SoftAP .scan() in Busy WiFi Environment with Photon Triggers SOS

I’ve discovered a problem with the SoftAP .scan() call. Sometimes the Photon returns the scan results of local APs properly. But sometimes, immediately upon issuing the .scan() request, the Photon begins irregularly flashing red. This goes on for 5-15 seconds on average, after which the Photon then power cycles. I am on v0.4.4 with no custom application code.

In my testing, this problem presents both with @mebrunet’s softap-setup-page and with the @brewnerd’s browserified implementation of softap-setup. I don’t think it has much to do with the JS side of things.
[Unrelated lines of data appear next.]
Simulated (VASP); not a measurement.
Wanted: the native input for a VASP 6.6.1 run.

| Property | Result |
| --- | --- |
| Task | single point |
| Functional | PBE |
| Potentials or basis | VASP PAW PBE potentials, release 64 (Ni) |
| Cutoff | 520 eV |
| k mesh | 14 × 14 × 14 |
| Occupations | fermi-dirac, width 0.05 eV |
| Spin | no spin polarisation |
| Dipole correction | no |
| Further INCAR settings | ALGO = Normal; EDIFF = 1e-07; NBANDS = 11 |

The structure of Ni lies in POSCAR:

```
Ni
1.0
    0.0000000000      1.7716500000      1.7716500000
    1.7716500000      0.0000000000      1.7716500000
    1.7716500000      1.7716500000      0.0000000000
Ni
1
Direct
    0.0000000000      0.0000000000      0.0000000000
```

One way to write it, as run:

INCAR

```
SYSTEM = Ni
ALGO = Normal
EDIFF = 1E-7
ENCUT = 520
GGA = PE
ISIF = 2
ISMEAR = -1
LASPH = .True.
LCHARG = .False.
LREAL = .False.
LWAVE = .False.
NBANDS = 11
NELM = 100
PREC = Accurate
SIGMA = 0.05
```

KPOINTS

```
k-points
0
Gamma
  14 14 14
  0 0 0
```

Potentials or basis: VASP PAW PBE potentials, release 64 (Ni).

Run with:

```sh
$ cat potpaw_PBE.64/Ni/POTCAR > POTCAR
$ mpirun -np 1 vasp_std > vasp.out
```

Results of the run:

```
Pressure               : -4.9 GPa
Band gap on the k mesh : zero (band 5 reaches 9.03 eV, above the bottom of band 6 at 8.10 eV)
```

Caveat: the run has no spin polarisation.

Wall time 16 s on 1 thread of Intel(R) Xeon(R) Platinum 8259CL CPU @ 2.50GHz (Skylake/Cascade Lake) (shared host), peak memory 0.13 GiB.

In my home, there is an upper bound of about 10 APs within range, and I have never seen this problem there. (I am going to script up a loop to test this more rigorously later today).

However, at my office, where there are 20+ APs on a regularly basis, this issue occurs almost half of the time I try to issue the .scan() request.

the irregular flashing red will be an SOS followed by a number of flashes, the number of flashes will let you know what type of error that made the photon crash. Have a look at the docs page for more info

2 Likes

Ok, understood!

I currently am in my home environment (10 WiFi APs) and I made a short script that just keeps executing .scan(). So far, the Photon has returned results with 100% success. Not a single SOS.

I will post back when I manage to cause an SOS, what type of SOS it is.

> I share this because it does provide a single piece of information which is that whatever is causing the SOS, it is correlated not to the machine or browser or Photon I use, but the surrounding WiFi environment alone.

2 Likes

Edit:
Ok, sorry, I lied: The SOS count is #11 (invalid case)

Original:
Ok, I’ve gone through the SoftAP process back at my office (3 separate times). The SOS count is #12 (pure virtual call).

1 Like

Ok, we've canvassed our office and discovered something interesting: the problem is directly correlated to the presence of a specific router:

Belkin AC750 Dual-Band Wireless Router
F9K1116 v1

When this router is on and nearby, SOS code #11 frequently happens. As soon as we unplug it, the SOS's stop occurring (as far as can be experimentally determined).

  • This router was broadcasting an SSID 32 chars long. We changed this to 6 chars as our first attempt to determine the underlying issue. This did not stop the SOS problem.
  • We also moved the router to different locations, locations where previously the SOS error never occurred. The SOS errors always followed. The errors seemed more frequent when we pointed the internal antenna of the Photon right at the router.
  • We next left the router on, but logged in and disabled both its 2.4GHz and 5.0GHz SSIDs. The SOS errors stopped.
  • We turned 5.0GHz back on. The SOS errors still did not occur.
  • We turned 5.0GHz off, and 2.4GHz on. Still, no errors.
  • We turned both 2.4GHz and 5.0GHz on, and restored the original 32 char SSIDs. This is the exact same configuration state as the router was in at the very beginning of this thread. The errors have not yet returned.

I'm not sure what to conclude from this. I'd like to say it was a router-specific issue that was resolved after we updated the configuration parameters a few times. However, if this was true:

  1. Why haven't any other WiFi devices ever had a problem with this router?
  2. Why would a corrupt or improperly configured router (again, an assumption that seems to contradict #1) cause an "Invalid Case" software failure in the Photon's firmware?

To my mind #2 is the most important issue at hand here. Even if the WiFi environment is improperly configured (assumption), the Photon should at least fail gracefully.

1 Like

Thanks for this insight and for taking time to toubleshoot and reserach the issue :+1:

SOS of invalid case, that’s much more tractable. Although looking through our source code, this isn’t used anywhere on the Photon, and only in firmware for the Core, so I’m really puzzled!

I totally agree that the Photon should never SOS regardless of the WiFi environment. As soon as we can determine what the exact cause is we’ll take steps to avoid this from happening.

OK, I just went back into the router, and changed the 5GHz channel from “Do Not Broadcast” to “Broadcast”. I hit scan, and I immediately get another Invalid Case SOS. Definitely 11 flashes, we filmed it and watched it in slo-mo. It’s definitely back to being a highly reproducable error now.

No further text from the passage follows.